OK, that’s not really true, we just made that up to make this story sound sexier, but there is some truth to our jest. Over the years, we’ve often wondered how the hell these guys can offer PCs for less than the cost of the parts. You know, like getting $2,900 worth of parts in a machine that cost $2,200.
We’re not sure if the cost of the parts in iBuypower’s Paladin F exceeds the price of the machine, but it probably gets close. The Paladin F sports Intel’s new hotness: the hexa-core 3.33GHz Core i7-980X (clocked up to 3.8GHz). Even with AMD’s new hexa-core CPU now on the market, Intel’s Core i7-980X is still clearly the recognized fastest CPU in der verold! To the 980X, iBuypower adds Nvidia’s top-dog GeForce GTX 480 card, aka Fermi. Also aboard are 6GB of Kingston DDR3/1600, a 1-kilowatt PSU, an LG Blu-ray combo drive, a 1.5TB hard drive, and RAID 0 SSDs, along with Windows 7 Home Premium. The entire system is embedded in a Zalman GS1000 Plus enclosure.

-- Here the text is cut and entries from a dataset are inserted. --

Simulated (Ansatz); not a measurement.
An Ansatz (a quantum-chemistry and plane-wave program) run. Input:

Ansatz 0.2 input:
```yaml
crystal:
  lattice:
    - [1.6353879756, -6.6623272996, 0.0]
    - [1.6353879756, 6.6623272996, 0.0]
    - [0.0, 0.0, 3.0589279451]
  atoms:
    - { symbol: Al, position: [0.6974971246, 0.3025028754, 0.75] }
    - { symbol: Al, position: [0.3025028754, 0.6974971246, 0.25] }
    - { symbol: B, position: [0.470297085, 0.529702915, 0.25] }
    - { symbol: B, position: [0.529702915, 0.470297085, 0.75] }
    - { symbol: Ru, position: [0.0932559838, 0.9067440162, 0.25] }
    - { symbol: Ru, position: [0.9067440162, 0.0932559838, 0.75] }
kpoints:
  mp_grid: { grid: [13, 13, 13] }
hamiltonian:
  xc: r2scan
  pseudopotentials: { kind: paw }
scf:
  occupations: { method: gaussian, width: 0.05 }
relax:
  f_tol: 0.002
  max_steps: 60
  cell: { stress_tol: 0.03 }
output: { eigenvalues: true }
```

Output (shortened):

Our first issue with the Paladin F stems from the storage configuration. In the rush to get a low-cost RAID 0 config in the PC, iBuypower used a pair of 30GB Kingston SSDNow V Series drives. That’s 60GB for your primary boot partition. We started to get nervous about space just by installing our 20GB of benchmark files on the machine. Fortunately, there’s also a 1.5TB Seagate drive in the mix—but come on, 60GB?
On the performance front, the Paladin F turned in good, but not insane, application numbers. Against our zero-point machine, a 2.66GHz Core i7-920 overclocked to 3.5GHz, the 3.8GHz Core i7-980 was about 35 percent faster in Vegas Pro 9 and Main Concept Reference. In ProShow Producer, the Paladin F only managed a 17 percent faster score. Lightroom saw a 15 percent boost.
In gaming, however, our zero-point dominated. Yes, the GeForce GTX 480 is the fastest single-GPU card in existence, but our zero-point uses a Radeon HD 5970 card, the single-fastest videocard in existence. That dual-GPU 5970 saw the Paladin F run roughly 23 percent slower in both Far Cry 2 and STALKER: Call of Pripyat. The asterisk on our 5970 card, though, is the cost and availability. You’d be lucky to find a Radeon HD 5970 for less than $700—if you can find one at all. It’s not an easy card to get, folks.
Of course, neither the Paladin F nor our zero-point can hold a candle to Digital Storm’s tri-CrossFire Hail Storm (reviewed in May) nor Main Gear’s tri-SLI Shift (reviewed in June). But here’s the kicker: Those two super PCs were $7,800 and $6,900, respectively. The Paladin F is $3,000.
Is it the fastest rig in der verold? No. We’re not even sure it’s the fastest in the Tri-State area, but for $3,000, you’re getting Intel’s best and a DX11 card that’s actually almost as fast as the dual-GPU 5970 card.
In the end, despite a couple configuration issues, the Paladin F is a solid machine and a darn good value.
Quiet; affordable; room to expand.
Incredibly small main partition; could use a second GPU.
|Processor||Intel 3.33GHz Core i7-980X (OC’d to 3.8GHz) with Acetek 550LC cooler |
|Mobo ||Gigabyte GA-X58A-UD5 |
|RAM||6GB Kingston DDR3/1600 in tri-channel mode |
|Videocard ||GeForce GTX 480 |
|Soundcard ||Onboard Realtek |
|Storage ||Two Kingston 30GB SSDNow V Series, 1.5TB Seagate Barracuda|
|Optical ||LG Blu-ray combo drive |
|Case/PSU ||Zalman GS1000 Plus / 1000 Watt PSU |
|Zero Point ||iBuypower Paladin F |
|Vegas Pro 9 (sec)||3,049 ||2,273|
|Lightroom 2.6 (sec) ||356 ||309 |
|ProShow 4 (sec) ||1,112||947 |
|Reference 1.6 (sec) ||2,113 ||1,553 |
|S.T.A.L.K.E.R.: CoP (fps)||42 ||32.3 (-23%) |
|Far Cry 2 (fps) ||114.4 ||87.7 (-23%) |
Our current desktop test bed consists of a quad-core 2.66GHz Core i7-920 overclocked to 3.5GHz, 6GB of Corsair DDR3/1333 overclocked to 1,750MHz, on a Gigabyte X58 motherboard. We are running an ATI Radeon HD 5970 graphics card, a 160GB Intel X25-M SSD, and the 64-bit version of Windows 7 Ultimate.